Posted on 2017-08-21
I also wrote a shorter and less personal report on undeadly, feel free to read it rather than this one if you don't want to know about other things than the hackathon.
August was a busy month events-wise. I had the visit of coworkers who work in France, because this year's Debconf took place here, in Montreal.
After a week of fun activities, I went to debconf with them. With my badge, people noticed I liked OpenBSD and during the 'Wine and Cheese' event, someone came to me to talk about OpenBSD. In fact he was sf@debian.org who is also sf@openbsd.org. I was very surprised to meet another OpenBSD developer at debconf!
I finally left debconf on Tuesday evening because I had to take the train on Wednesday morning with mpi@ to go to Toronto. In the train I was slacking on the Internet when I noticed mpi@ was already hacking with his $EDITOR. I felt guilty so I began to update graphics/pqiv. Fortunately, jca@ was already in the hackroom so he was available to help/review. It was cool to begin with that port because it's a very simple port and I had to learn about the new COMPILER variable, thus I could easily focus just on that.
I also took the opportunity of the train journey to ask mpi@ questions about networking stuff which leaded to more things I want to dig in.
Once I arrived in the hackroom, I committed a duplicity update I had in my tree for a long time. I also looked at a submission on ports@ which needed some help because of libressl vs openssl and once I received some ok I put it in the tree.

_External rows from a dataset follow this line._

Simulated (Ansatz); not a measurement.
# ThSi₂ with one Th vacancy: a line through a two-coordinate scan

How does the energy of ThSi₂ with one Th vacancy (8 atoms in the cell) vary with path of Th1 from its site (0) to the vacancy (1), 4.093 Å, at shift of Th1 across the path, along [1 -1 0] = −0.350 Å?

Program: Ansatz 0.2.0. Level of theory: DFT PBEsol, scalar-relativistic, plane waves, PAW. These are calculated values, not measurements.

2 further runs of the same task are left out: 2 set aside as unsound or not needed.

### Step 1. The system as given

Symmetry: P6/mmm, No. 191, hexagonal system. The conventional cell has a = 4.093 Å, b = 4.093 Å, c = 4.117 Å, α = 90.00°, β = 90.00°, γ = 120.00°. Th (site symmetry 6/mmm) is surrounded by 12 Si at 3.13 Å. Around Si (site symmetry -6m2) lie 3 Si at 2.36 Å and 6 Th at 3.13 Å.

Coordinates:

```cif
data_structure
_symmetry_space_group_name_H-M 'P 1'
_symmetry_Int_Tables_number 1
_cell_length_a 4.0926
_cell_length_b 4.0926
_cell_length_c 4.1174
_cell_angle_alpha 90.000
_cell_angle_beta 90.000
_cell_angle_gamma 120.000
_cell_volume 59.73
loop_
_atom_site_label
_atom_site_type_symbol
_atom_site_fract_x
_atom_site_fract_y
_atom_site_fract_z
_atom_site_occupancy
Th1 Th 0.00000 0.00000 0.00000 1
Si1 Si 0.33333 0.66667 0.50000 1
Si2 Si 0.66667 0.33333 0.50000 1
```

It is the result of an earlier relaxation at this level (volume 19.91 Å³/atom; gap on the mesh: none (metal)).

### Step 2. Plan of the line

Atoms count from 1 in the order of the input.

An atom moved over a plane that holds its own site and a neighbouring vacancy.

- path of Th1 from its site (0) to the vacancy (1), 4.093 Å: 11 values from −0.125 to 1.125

Over the last few weeks I've been looking at porting some OpenBGPD check for nagios-like monitoring system to improve my dayjob's monitoring system. I realized then that I didn't even check what we already had in the ports tree. We had a check that I quickly tested and it appeared to be broken. afresh1@, who is the check maintainer and upstream hadn't arrived yet, I asked other developers that I know they run BGPd in production what they use. I got to know about how they did their monitoring which was pretty interesting!
To look at something else than the ports tree, I began to look at updating xkeyboard-config which is one of the tool used by xenocara. I already did the last update but at the time I didn't notice we had some local patches so I wanted to do it more carefully this time. I had some troubles doing this update so I took care of writing some notes about how I did it so next time should be easier.
Finally afresh1@ arrived and I told him about the bgpd check problem and in fact he had fixed it two years ago but forgot to update the port. He quickly committed an update to close the case.
One thing I wanted to do during this hackathon was updating haproxy. A few months ago when they release the latest branch, I didn't succeed to update our port to it because of libressl vs openssl. It wasn't such a big deal because old-stable branch was still supported. After waiting 9 months, I just grabbed the patch Bernard Spil did for TrueOS and it just worked so I was really happy!
In addition of that, I updated the other ports I maintained and I finally reached a state where all the ports I maintained were up to date \o/
To sum up, I did everything I wanted during this hackaton, with more ease than I thought. I had the opportunity to have really interesting discussions with a lot of other developers (during our social event but not only). Thanks a lot to the University of Toronto for hosting us (in a very nice part of the city and krw@ for organizing!